Multinomial naive bayes classifier with a kick of java


Licenses
CNRI-Python-GPL-Compatible/Zed
Install
gem install bae -v 0.2.0

Documentation

Bae

Bae is a multinomial naive bayes classifier based on another gem "naivebayes", only this one uses java to do the heavy lifting.

By default this will use the vanilla ruby implementation, but you can use the native classifier written in java.

require 'bae/native_classifier'

classifier = ::Bae::NativeClassifier.new

Installation

Add this line to your application's Gemfile:

gem 'bae'

And then execute:

$ bundle

Or install it yourself as:

$ gem install bae

Usage

You can refer to "naivebayes" gem for more documentation, or the tests for examples. Here is a copy/ paster example:

You can provide a frequency hash to the trainer

classifier = ::Bae::Classifier.new
classifier.train("positive", {"aaa" => 0, "bbb" => 1})
classifier.train("negative", {"ccc" => 2, "ddd" => 3})

classifier.finish_training!

classifier.classify({"aaa" => 1, "bbb" => 1})

#=> {"positive" => 0.8767123287671234, "negative" => 0.12328767123287669}

Or you can train with strings

classifier = ::Bae::Classifier.new
classifier.train("positive", "aaa aaa bbb");
classifier.train("negative", "ccc ccc ddd ddd");
classifier.train("neutral", "eee eee eee fff fff fff");

classifier.finish_training!

classifier.classify("aaa bbb")

#=> {"positive"=>0.8962655601659751, "negative"=>0.0663900414937759, "neutral"=>0.037344398340248955}

Saving State

You can actually save a snapshot of the trained classifier to disk and load it into memory.

# From the example above...
classifier = ::Bae::Classifier.new
classifier.train("positive", {"aaa" => 0, "bbb" => 1})
classifier.train("negative", {"ccc" => 2, "ddd" => 3})
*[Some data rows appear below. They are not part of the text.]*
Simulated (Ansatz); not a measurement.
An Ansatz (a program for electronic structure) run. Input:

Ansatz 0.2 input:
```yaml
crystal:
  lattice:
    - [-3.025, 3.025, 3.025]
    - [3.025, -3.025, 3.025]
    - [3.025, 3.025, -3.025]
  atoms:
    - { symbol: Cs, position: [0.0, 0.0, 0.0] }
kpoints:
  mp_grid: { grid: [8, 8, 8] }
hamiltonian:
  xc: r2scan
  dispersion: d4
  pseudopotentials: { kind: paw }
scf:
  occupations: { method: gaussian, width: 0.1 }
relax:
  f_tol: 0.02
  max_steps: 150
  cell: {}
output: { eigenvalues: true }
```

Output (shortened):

classifier.finish_training!

classifier.classify({"aaa" => 1, "bbb" => 1})
#=> {"positive" => 0.8767123287671234, "negative" => 0.12328767123287669}

# Now let's save it to disk
classifier.save_state("/tmp/some_state.json")

# Let's create a new classifier and load from the sate we just saved
classifier = ::Bae::Classifier.new
classifier.load_state("/tmp/some_state.json")

# Now we can classify without retraining
classifier.classify({"aaa" => 1, "bbb" => 1})
#=> {"positive" => 0.8767123287671234, "negative" => 0.12328767123287669}

Contributing

  1. Fork it ( https://github.com/film42/bae/fork )
  2. Create your feature branch (git checkout -b my-new-feature)
  3. Commit your changes (git commit -am 'Add some feature')
  4. Push to the branch (git push origin my-new-feature)
  5. Create a new Pull Request